Wanna learn how to do a Bipsin? Checkout this Bigspin Trick Tip by Wyatt Brown.
In order to learn the bigspin correctly, it is recommended that you first be comfortable with the following tricks:
Shove it
Pop Shove it
360 Shove it
Flat water backside spin
Backside 180
Before getting right into learning the bigspin, you first need to know what goes in to making a proper bigspin. The bigspin involves a 360 shove it with a 180 body varial, causing you to land switch. The body varial is in the same direction as the board. For regular riders this rotation is to the right, and for goofy riders it is to the left.
To start learning the bigspin you must have a good foot placement, or it will be quite hard to accomplish the trick. When it comes down to it, your foot placement for the bigspin and for all tricks is all about your personal preference and what works for you. However, I like to have both my feet a little bit further back on the board towards the tail rather than too far forward. My front foot is centered on the board and my rear foot is more toward the toe edge of the board, giving me more power and leverage to flick the board when initiating the spin.
To get comfortable with the feeling of rotating the board while you rotate your body, prepare yourself for the bigspin by doing a shove it, and then a backside 180 revert. Continue to do this, slowly doing the revert earlier and quicker, until you have reached the point where you are spinning your revert as you do the shove it. This motion is pretty much a bigspin, and you just need to gradually make a larger and faster spin until you can complete an entire 180 body varial and 360 shove it at the same time. To land a complete bigspin, starting completely forward and landing switch aiming the complete opposite direction is difficult. You must gradually work your way up to this. In fact, most people “cheat” a little when performing bigspins, by starting some of your rotation before your flick the board, and then catching it before it is completely straight. You must try and complete as much as you can, if you revert too much upon landing or you rotate a lot in the beginning, it isn’t a very good looking bigspin, if it is a bigspin at all.

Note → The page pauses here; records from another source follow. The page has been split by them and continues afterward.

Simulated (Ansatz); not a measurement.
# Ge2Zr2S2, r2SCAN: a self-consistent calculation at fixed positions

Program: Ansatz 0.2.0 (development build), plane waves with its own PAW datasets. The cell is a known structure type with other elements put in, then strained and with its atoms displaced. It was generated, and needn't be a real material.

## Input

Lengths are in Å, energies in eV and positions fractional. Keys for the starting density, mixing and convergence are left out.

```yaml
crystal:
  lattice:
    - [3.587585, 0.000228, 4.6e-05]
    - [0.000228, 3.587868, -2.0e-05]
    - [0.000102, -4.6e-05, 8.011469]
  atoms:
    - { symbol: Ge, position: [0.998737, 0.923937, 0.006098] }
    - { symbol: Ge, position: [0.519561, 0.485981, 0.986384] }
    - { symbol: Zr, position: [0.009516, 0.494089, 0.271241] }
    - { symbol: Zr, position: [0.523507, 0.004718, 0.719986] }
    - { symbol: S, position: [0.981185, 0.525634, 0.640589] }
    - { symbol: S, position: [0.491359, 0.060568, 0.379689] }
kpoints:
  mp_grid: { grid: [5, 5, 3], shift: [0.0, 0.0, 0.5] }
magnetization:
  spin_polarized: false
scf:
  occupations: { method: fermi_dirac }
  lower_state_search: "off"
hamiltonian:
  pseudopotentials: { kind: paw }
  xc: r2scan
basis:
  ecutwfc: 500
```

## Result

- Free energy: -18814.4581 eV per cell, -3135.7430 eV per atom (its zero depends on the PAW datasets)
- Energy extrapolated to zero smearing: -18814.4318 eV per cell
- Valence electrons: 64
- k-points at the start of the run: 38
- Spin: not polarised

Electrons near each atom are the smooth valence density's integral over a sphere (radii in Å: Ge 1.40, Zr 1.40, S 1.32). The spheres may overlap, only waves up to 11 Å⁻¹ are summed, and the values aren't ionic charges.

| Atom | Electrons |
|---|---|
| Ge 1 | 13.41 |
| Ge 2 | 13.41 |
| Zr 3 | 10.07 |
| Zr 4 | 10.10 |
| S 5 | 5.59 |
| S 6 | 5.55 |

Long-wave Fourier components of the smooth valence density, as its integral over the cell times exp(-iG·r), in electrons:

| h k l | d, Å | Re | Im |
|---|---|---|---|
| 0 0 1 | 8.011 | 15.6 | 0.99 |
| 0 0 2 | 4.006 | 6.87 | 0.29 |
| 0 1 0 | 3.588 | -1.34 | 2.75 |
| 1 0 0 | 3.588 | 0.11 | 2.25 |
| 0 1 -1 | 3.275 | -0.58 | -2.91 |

When you are at the beginning of the bigspin and you have flicked the board and are about to begin rotating your body, it is important to lead the spin with your head and shoulders. Doing this ensures that you will rotate your entire body and not just your lower body. Throwing your head and shoulders into the rotation first will cause your legs to follow the same rotation. Having any counter rotation in your upper body makes it very hard to fully complete the body varial, and it also puts a lot of your weight forward in the direction you are traveling. This can easily make you catch your heel edge when landing, causing you to fall. This is why it is important to commit your whole body into the spin. When you are ready to land, locate the spot on your board where you want your feet to land and stomp down smoothly, bending your knees, turning your head into the direction you are riding. Then ride away clean, having landed a perfect bigspin.
Once you have mastered the bigspin, you can then start adding some pop to it. Knowing how to pop your bigspins means you can throw them over obstacles for more of a challenge. you can even do them onto boxes, off of boxes, you can do them on jumps, there are so many possibilities. Along with the bigspin are a lot of variations. You can do frontside bigspins, bigger spins, no comply bigspins, no compleezy bigspins, fakie bigspins, switch bigspins, and more. There are such a vast number of possibilities, and it all starts with the basic and fundamental backside bigspin.